Played one full game and one up until end of exploration now. The first was my usual, pre-1.2.5 strategy of playing at - or just above - the settlement cap, getting at least 3 cities in antiquity and 7 in exploration, carried into modern. The second was trying to go tall and stay way under the limit - 3 cities, 11 towns feeding them - to set up a Qajar game for modern. A few observations:
Positives
* As expected, the UI improvements are big step in the right direction.
* I like the global production cost increase for each new city you create. Even if you know you will want more cities at some point, the answer to "when?" is no longer "as early as you can". That's great.
* The change to skills is fantastic, and how it should have been from the start - some decent upgrades along the way, but diminished past the first few points, with the infinite node now being just a little bit extra, rather that the one you try to reach ASAP. Mixing and matching trees feels much better as a result, and the yields don't swing as wildly depending on your future tech/future civic luck.
* The change to city-states is even better. It's no longer the wrong play to spend your initial influence on anything other than a scientific IP (and that alone is already a massive win). On the whole, the extra power they give is now meaningful, but not overwhelmingly so. You still want multiples, but you no longer need them all, and you no longer need them as early as possible. The individual games feel far more varied as a result.
* On the whole, exploration feels much better to play now. Neither of my two games were spent spamming walls and merchants past turn 60 and waiting for it to end. Start of modern feels a little better, too. I'm still well ahead in both games, but the lead is not quite as unassailable, which makes it feel like there's bit more to do; and with fewer infinite yield multipliers, the benefits of your picked civilization are more pronounced. Big win all around.
Needs further look
* The warehouse building reward from city-states becomes the new default best pick - and it's strong enough to make getting one of science, culture and economy city-state early the new default best strategy. From exploration onward, it's lots of yields for free versus a bit of yields in exchange for production or growth. It needs a nerf; either have it apply to only one building type (i.e. culture on granaries, science on sawmills, gold on brickyards), or have it only apply in either towns or cities. Otherwise, the alternatives are all inferior (except maybe the tile improvement if you care about the yields in the next era more than the current one).

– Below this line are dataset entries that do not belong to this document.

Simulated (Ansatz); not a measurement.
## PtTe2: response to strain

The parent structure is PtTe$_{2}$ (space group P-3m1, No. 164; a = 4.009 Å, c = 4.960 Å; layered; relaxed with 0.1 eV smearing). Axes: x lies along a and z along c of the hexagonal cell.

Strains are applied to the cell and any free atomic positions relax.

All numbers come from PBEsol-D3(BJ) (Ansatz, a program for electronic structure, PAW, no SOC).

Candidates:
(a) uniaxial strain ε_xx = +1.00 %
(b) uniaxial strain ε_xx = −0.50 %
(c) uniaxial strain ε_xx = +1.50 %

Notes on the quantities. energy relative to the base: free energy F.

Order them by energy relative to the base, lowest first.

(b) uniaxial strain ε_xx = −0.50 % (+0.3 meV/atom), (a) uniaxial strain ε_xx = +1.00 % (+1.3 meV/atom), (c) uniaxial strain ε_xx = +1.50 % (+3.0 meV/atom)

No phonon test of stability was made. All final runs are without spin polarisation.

* The baseline antiquity production costs for buildings are too high now. The era felt just right before, since you didn't have your rural populations or skill point multipliers in place yet. You already had to specialise your cities, with early buildings taking a while to build, and only speeding up by the end of the era. Unlike exploration and modern, it didn't need slowing down.
Didn't really change much
* I don't think the new city states created any new strategies, really. Influence is always good, so I will grab the tile improvement for it when I can. Happiness is still a meaningless yield beyond antiquity (unless you played Maurya and can convert it into something useful), so I won't get out of my way to grab any of it. Food is fine. I don't mind those two new types being here, but they feel like the least impactful part of the patch. I'm not excited to see any of them, and I doubt they will bring any lapsed players back. I'd rather the balance focus stayed on tweaking what's here already, rather than adding even more moving parts.
Negatives
* The one obvious misfire is the scaling building cost within the city. It very quickly outpaces the penalty for converting another town into city, which leads to a few very odd, and likely untintended consequences. First and worst; if the extra 10% per city was meant to reward tall play, the scaling cost within the city pushes you towards playing as wide as you can even harder than before. In my 3-city game, I converted couple extra towns late in the era for couple more unique Abbasid districts, and with barely any setup they were outproducing the original three cities. But the weirdness doesn't stop there - partway through exploration, building a late wonder was taking fewer turns than building a temple would. And the building costs at the start of modern were bizarrely high in my first game, since it clearly counts the obsolete buildings. That meant that my most productive city was a newly converted town with basically nothing in it, handily beating my very first capital.
I think this needs a fundamental revisit, but the two quick suggestions I'd make is:
- reward overbuilding in your old cities; if the obsolete buildings count towards maximum, suppress that penalty completely when you overbuild - so creating new urban tiles will still be expensive, but overbuilding an old city will at least feel no worse than starting a new one from scratch
or, better yet
- rather than scaling the penalty for number of buildings within city, apply a more aggressive scaling for duplicates of the same building (completed or in progress to avoid cheesing); make it so the meaningful choice is which city should hold your first guild hall or inn, rather than deciding if it's better off to just skip it alltogether so you can spam academies faster everywhere. If the objective was to specialise your towns more, nothing in the current system rewards it.
On the whole, massive improvement, though, and I hope they continue in this direction. I am looking forward to my modern game with Qajar, which is a nice change from playing through that era on autopilot.